When I was pregnant, I read all the books, followed a handful of bloggers and chatted with friends and family about what post-baby life would be like. Most summed it up as a magical time of bonding with baby and growing as a couple. (Sleep-deprived and spit-up covered, but magical nonetheless.)
While I’ve found all of that to be true, there are several things people didn’t tell me about welcoming a little one into the world and how are lives would change from our B.M. (Before Maddox) days. Jared and I didn’t have much exposure to babies before becoming pregnant so I knew there would be a learning curve and that life would surely be different, but I just didn’t know how. Three months into parenthood and I’m here to share some things I’ve picked up along the way.
Little boys pee. A lot. Ok, in full disclosure, I did have several people warn me while I was pregnant that if I had a boy, I’d either need to develop cat-like reflexes or invest in “pee-pee teepees” to dodge the frequent sprays at diaper changes. What I didn’t know was that it would be at every single changing. EVERY. SINGLE. ONE.
Or that just when you think you’ve got it contained, somehow it seeps out the back of the diaper, while the front remains dry.
It’s truly one of life’s greatest mysteries.
We’ve now nearly mastered the art of pee-free diaper changes, but just when we think we’ve got it under control, little man reminds us who’s boss.
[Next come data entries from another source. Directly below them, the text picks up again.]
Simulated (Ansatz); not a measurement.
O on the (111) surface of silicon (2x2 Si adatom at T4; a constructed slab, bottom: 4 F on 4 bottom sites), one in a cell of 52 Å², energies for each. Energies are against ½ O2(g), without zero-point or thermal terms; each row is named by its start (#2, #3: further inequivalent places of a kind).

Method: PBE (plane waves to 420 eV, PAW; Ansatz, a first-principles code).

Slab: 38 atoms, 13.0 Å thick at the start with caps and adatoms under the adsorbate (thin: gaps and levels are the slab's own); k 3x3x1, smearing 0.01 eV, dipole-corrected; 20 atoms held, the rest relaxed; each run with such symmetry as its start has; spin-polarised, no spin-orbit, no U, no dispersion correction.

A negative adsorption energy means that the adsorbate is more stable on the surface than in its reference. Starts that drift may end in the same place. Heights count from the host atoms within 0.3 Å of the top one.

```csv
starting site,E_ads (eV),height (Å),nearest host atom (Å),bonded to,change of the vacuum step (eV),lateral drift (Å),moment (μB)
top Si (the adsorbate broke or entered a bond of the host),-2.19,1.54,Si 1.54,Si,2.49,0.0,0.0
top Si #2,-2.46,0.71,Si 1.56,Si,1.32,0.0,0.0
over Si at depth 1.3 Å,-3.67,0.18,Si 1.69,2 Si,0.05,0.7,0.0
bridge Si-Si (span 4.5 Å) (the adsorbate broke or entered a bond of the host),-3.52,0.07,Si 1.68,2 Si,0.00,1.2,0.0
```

You become acutely more aware of time. When your days revolve around feeding a little person every two hours (or one hour, or every 25 minutes — some days are LONG, people), you find yourself looking at the clock even more than a Friday afternoon at work. This means that if you adjust baby’s feeding and changing schedule to accommodate for guests coming over at 6:00, guests better be arriving at 6:00. Not 6:15, and for the love of all things holy, not 5:45. (And if you come 30 minutes early, chances are I don’t have makeup on, Maddox needs changing and the vacuum is still out because I just cleaned for the first time in a week). #sorrynotsorry
On a more serious, sad note, you also realize just how fleeting time is. Each milestone is equal parts exciting and heartbreaking because even though it’s fun to watch Maddox learn new things and grow, I know my baby will never be as little as he is right now.
Freezer meals aren’t all they’re cracked up to be. Disclaimer: We enjoyed some seriously DELICIOUS meals made by our dear friends and family throughout the first couple months of my maternity leave. So what’s the problem? Freezer meals often need to be thawed out in the refrigerator the night before and at the end of the day, when you finally get dinner on the table (and eaten—these things don’t necessarily happen at the same time), then fold laundry, give the baby a bath and put him to bed, the last thing on your mind is what’s for dinner the next night.
I also found that, some days, cooking a meal made me feel more like “me.” And when it seems as though your life revolves around baby, it’s good to feel like yourself again. (See next bullet.)
You will remember what life was like before baby. At least I hope you do. I’ll be the first to admit that I struggled with the transition in the first few weeks after bringing Maddox home. I didn’t realize how much time Jared and I spent together in our B.M. days — even if it was as simple as going to the gym or picking up groceries. Then a baby was added to the mix and our lives were suddenly dictated by feedings, naps and carrying a minimum of four bags everywhere we went. It was a quick realization that it wasn’t about ‘me’ or even ‘us’ anymore; we had a little guy to care for and keep alive in general.
While our lives may have been flipped upside down, having a baby still didn’t change my hobbies or the need to enjoy a glass of wine and conversation with my husband. Whether it was planning a weekend getaway or as simple as getting out for a run, maintaining a piece of my identity was important and helped me on the days when I felt like all I was good for was being a milk machine.
All your emotions multiply by 10. Happiness, impatience, pride, fear and love — especially love.
You’ll feel everything bigger than ever before. And it’s more wonderful than you could ever imagine.